We visited Taganyahu Swao (Taagen) at his apartment on Eastern Parkway, a cheerful apartment filled with sunlight where he lives with his wife and son. A bedroom doubles as his art studio, where he works on a variety projects using woodcuts, paintings, and stop animation using a Super 8 camera. His woodcuts, which combine imagery of chaotic urban scenes clashing with humanity and the natural world, are never completed until he’s worked a car, truck, or another form transportation in the composition. He works from memories and snapshots from trips to Brazil, Jamaica, and Europe. Taagen is also deeply involved in creating music videos, from animating a Tom Waits video to directing and producing a series of videos from independent reggae musicians in the city where he grew up, Kingston, Jamaica.
NNNY: Describe your experience moving to the United States.

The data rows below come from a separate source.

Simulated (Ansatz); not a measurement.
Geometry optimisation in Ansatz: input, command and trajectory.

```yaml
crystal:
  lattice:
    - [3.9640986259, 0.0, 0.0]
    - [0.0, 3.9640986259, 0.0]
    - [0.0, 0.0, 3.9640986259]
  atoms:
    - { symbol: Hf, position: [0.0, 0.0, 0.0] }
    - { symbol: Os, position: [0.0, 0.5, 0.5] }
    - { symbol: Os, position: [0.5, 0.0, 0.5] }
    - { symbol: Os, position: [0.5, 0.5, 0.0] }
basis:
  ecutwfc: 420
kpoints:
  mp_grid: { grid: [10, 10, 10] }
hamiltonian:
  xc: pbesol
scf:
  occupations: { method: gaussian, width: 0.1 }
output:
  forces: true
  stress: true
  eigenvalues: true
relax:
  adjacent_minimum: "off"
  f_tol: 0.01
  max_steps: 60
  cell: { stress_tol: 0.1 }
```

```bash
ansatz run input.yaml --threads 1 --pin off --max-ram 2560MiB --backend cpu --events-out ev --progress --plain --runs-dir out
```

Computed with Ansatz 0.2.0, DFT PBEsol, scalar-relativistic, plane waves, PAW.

Taagen: I was born and raised in Kingston, Jamaica. My mother had to go to the states for work. She would leave us with my father. My grandparents and an uncle all lived with us at time. My mother eventually called my brother and my sister and I to come up and stay with her in the states. My parents were no longer really together and my Dad didn’t want to go. So I went to the states to live when I was 12. It wasn’t my first time being in the states as I had visited and spent time there with my family growing up. I had no idea though that this was where I would be spending the majority of my life. My father moved up to Brooklyn two years later. I went to high school and then college in New York. My first apartment out of college was in Brooklyn. My first son was conceived of and born in Brooklyn. I have been back to Jamaica and spent a long time living in Brazil. However I always return to Brooklyn New York.
NNNY: What was the evolution of you becoming an artist?
Taagen: My father is a Rastafarian painter, illustrator, has his own comic book and is an all around life artist. He played the flute, did back flips, a lot of martial arts, loved films, Julio Iglesias, Ralph Tamar and lots of obscure music. This was quite eccentric for a man who lived in conservative Kingston, Jamaica. And even for the Rastafarian community. So growing up with him I knew that I was different from the day I stepped in school and saw I was the only one with long dreadlocks! I did everything my dad did. There was no start to becoming an artist cause the way we lived was always creative. I only became conscious of this when I left my house and saw that other people didn't live eat or even talk the way we did. So I was always different and it was my destiny to be an artist from birth.
NNNY: Describe your studio practice.
Taagen: My studio is in my home. For the time being I don't have finances to have a space exclusively to create artwork. So my living room sometimes serves as the space but mostly I work in my bedroom, which has 2 large windows, a table with my computer on it, my dresser with my wife and I's clothes and two cabinets that holds everything from art supplies to musical instruments. I try to get it in during the afternoon hours while my children are at school but I usually work at night when they are asleep. It's a very peaceful time.
NNNY: What successes and difficulties have you had as a foreign–born artist in New York?
Taagen: I feel if I had grown up in the states I maybe a little more conditioned to the system here. However since I grow up in Jamaica, came here when I was 12 then travelled to Europe during college, and lived in Brazil for two years after school. I experience a feeling of constantly contrasting and comparing things. A feeling as if everywhere being foreign to me and also myself being a foreigner. Going back to Jamaica is the most jarring of all, as I am now a foreigner in my own home as the people treat me like that and I have yet to stay long enough for myself to feel re-acclimated there. So this is my difficulty as a foreign born artist in New York. As I do claim New York and I feel I represent New York. One success is that there are many foreigners and foreign-born artists here in New York. There is an immediate connection and feeling of understanding when meeting friends and other artists who've had a similar experience as a foreign born artist in New York. We all unite and claim our New York-ness in that regard. As mostly everyone in New York is a transplant. So connecting with this larger community of foreign-born artists for me is a great success.
NNNY: How has moving to the United States influenced your art?
Taagen: Moving to New York was a great influence as there was a huge exposure to many different mediums and forms of art that I hadn't seen in Jamaica. Growing up in Jamaica, there is art yet art doesn't have as strong a presence as it does here. Music is the main antidote for the masses and art comes second if not third or fourth. This great exposure has made me question, change and dig deeper into my ideologies of what is art. And the creation of it especially. Process is very important to me. Without having learned the processes that I was exposed to and learned here, I would be a different artist.
NNNY: What are your upcoming shows, projects, etc?
Taagen: I have my first solo exhibition at a small gallery which just recently opened up called Lotus Temple of Visions in Red Hook, Brooklyn June 21st. I'm very excited about this show. I'm also finishing my first feature film this year. I'm beginning to work on a very large woodcut for the Non-Native York Show!